Wind, photovoltaic, and load uncertainties are normalized, and the entropy weight method is applied to calculate their respective weights: 0.313 for photovoltaics, 0.328 for wind power, and 0.359 for load. The IGDT model based on entropy weight is:
$$\alpha = \min(\alpha_{pv}, \alpha_{wt}, \alpha_L)$$
$$\text{where } \alpha_{pv} = \frac{\alpha}{\omega_{pv}}, \alpha_{wt} = \frac{\alpha}{\omega_{wt}}, \alpha_L = \frac{\alpha}{\omega_L}$$
Here, \( \alpha_{pv} \), \( \alpha_{wt} \), and \( \alpha_L \) are the uncertainty degrees for photovoltaics, wind power, and load, respectively; \( \omega_{pv} \), \( \omega_{wt} \), and \( \omega_L \) are their corresponding weights; and \( \alpha \) is the overall system robustness.

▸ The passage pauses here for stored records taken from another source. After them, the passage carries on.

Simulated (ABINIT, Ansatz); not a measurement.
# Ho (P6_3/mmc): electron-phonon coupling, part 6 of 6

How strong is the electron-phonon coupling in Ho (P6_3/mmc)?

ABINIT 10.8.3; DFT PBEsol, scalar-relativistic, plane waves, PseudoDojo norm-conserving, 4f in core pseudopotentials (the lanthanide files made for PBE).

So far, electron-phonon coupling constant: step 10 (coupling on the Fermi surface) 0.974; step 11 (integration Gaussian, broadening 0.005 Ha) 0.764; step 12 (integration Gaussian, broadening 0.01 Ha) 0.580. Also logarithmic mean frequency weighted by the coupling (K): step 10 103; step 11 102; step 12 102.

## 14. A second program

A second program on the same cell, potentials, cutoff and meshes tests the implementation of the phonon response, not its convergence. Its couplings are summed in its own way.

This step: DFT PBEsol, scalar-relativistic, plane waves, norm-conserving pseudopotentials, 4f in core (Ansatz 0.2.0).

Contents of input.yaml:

For solving the optimization model, the traditional NSGA-II algorithm is improved to UGNSGA-II, incorporating uniform aggregation intervals and Gini weights. The Gini coefficient \( G_i \) for the population under the \( i \)-th objective function is calculated as:
$$G_i = \frac{\sum_{j=1}^{n-1} s_{i,j}}{2(n-1) \mu_i}$$
$$s_{i,j} = f’_{i,j+1} – f’_{i,j}$$
where \( s_{i,j} \) is the difference between the function values of the \( (j+1) \)-th and \( j \)-th individuals sorted by the \( i \)-th objective function, \( \mu_i \) is the mean of the \( i \)-th objective function values, and \( f’_{i,j} \) is the membership-standardized function value of \( f_{ij} \) (the function value of the \( j \)-th individual sorted by the \( i \)-th objective function). The Gini weight \( \omega_i \) for the \( i \)-th objective function is:
$$\omega_i = \frac{1 – G_i}{\sum_{k=1}^{m} (1 – G_k)}$$
The uniform aggregation distance for individual \( j \) is:
$$d_j = \sum_{i=1}^{m} u’_{i,j}$$
where \( u’_{i,j} \) represents the uniformity of the aggregation interval formed by individuals \( j-1 \), \( j \), and \( j+1 \) under the \( i \)-th objective function, and \( m \) is the number of objective functions. The UGNSGA-II algorithm process involves initializing the population, calculating uniform aggregation distances, non-dominated sorting, selection, crossover, mutation, combining parent and offspring populations, and iterating until the maximum number of generations is reached.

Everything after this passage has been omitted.